Remco shares his tips on how to come out yourself and how to best support a colleague who has come out in your workplace.

Diversity and inclusion is a key pillar of The Social Hub community and a non-negotiable within any one of our spaces. But that’s not always the case in work environments. We caught up with one of our ambassadors, Remco Boxelaar, founder of Corporate Queer to hear about his experiences and what he’s doing to drive change.

What keeps Remco up at night?

After starting his career in a corporate workplace, Remco quickly discovered that it was not the most welcoming of environments. Despite the fact that the Netherlands is considered one of the most progressive countries in the world when it comes to LGBTIA+ rights, there’s still discrimination taking place every day.

The clear binary distinctions between men and women were what startled Remco the most in his day-to-day life. He found this black and white thinking very restrictive. For example, what men were expected to wear and what women were expected to wear. As someone who sees gender as more fluid and behaviours and actions being led by feeling rather than gender, he always felt like he had to modify himself and conform.

There seemed to be an unspoken rule that the way you dressed determined your professionalism. So, veering outside the lines, being yourself, for example, Remco says he would wear nail varnish, that would be deemed unprofessional and he’d be taken less seriously.

The Corporate Queer

Corporate Queer is motivated to change the stereotype of what it means to be ‘corporate’ and also to encourage people to be themselves. Founded by Remco himself in 2018, the online platform stimulates LGBTIA+ professionals to express themselves openly and proudly at work. In the last five years, it’s grown to a community of over 5,000 and continues to grow by the day. Members are bound by the same mindset of challenging heteronormativity and motivated to lead for a more diverse and inclusive workplace and world.

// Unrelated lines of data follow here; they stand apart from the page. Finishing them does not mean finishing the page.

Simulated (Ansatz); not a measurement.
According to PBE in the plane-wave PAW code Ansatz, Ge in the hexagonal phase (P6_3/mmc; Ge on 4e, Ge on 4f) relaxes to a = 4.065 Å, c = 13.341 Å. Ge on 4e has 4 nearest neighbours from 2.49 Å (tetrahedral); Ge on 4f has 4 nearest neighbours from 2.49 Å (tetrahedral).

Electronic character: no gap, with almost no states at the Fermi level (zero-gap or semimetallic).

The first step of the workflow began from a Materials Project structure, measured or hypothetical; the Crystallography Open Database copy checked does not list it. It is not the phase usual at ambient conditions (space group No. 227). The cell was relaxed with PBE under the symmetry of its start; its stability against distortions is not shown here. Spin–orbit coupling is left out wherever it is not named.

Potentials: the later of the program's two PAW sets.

In this article, he shares tips on what to consider before you choose to share your story with your employer and teammates. He also gives tips on how you can be an ally to someone if they come out to you at work.

Collection of images representing Pride & the LGBTQIA+ cmmunity.

Two tips for coming out at work

The workplace is an environment where you should feel comfortable to always be yourself. It’s totally up to you how much you share with your colleagues and employees, but if you feel you’re at a stage in your journey where you’d like to share your sexual orientation, these are some tips that could help the process.

1. Trust is key

“It’s about your safety,” says Remco. “Tell a colleague that you trust, [because] you don’t want people gossiping behind your back”. When it comes to disclosing anything personal, we’re vulnerable. That’s why it’s key to feel like you have an ally who you can rely on and makes you feel safe in their presence. It’s also wise to build yourself up and tell one person to begin with, rather than a whole group. When you do choose to share with a wider group, you’ll have the backing of your friend. Don’t be afraid to share with them what you need and how they can best support you in this environment.

2. Find out more about your organisation

Before you disclose something personal, it’s good to have a rough idea of what kind of reaction you’ll be met with. Hopefully most organisations are exercising diversity and inclusion and have respect for every individual who works for them, but it’s also useful to know what their official standing is. “Check out their HR policies. Do you feel included in them?” If not, maybe you could consider how you could step into a role to create more diversity and inclusion. “It’s a role that gives me a lot of joy and fulfilment.” Next to your trusted friend who you can rely on, it’s useful to have a person in a more senior position who you trust and feel you can develop these ideas with. Possibly there are more people in your organisation who feel under-represented and insecure, so this gives a chance for more individuals to find their voice.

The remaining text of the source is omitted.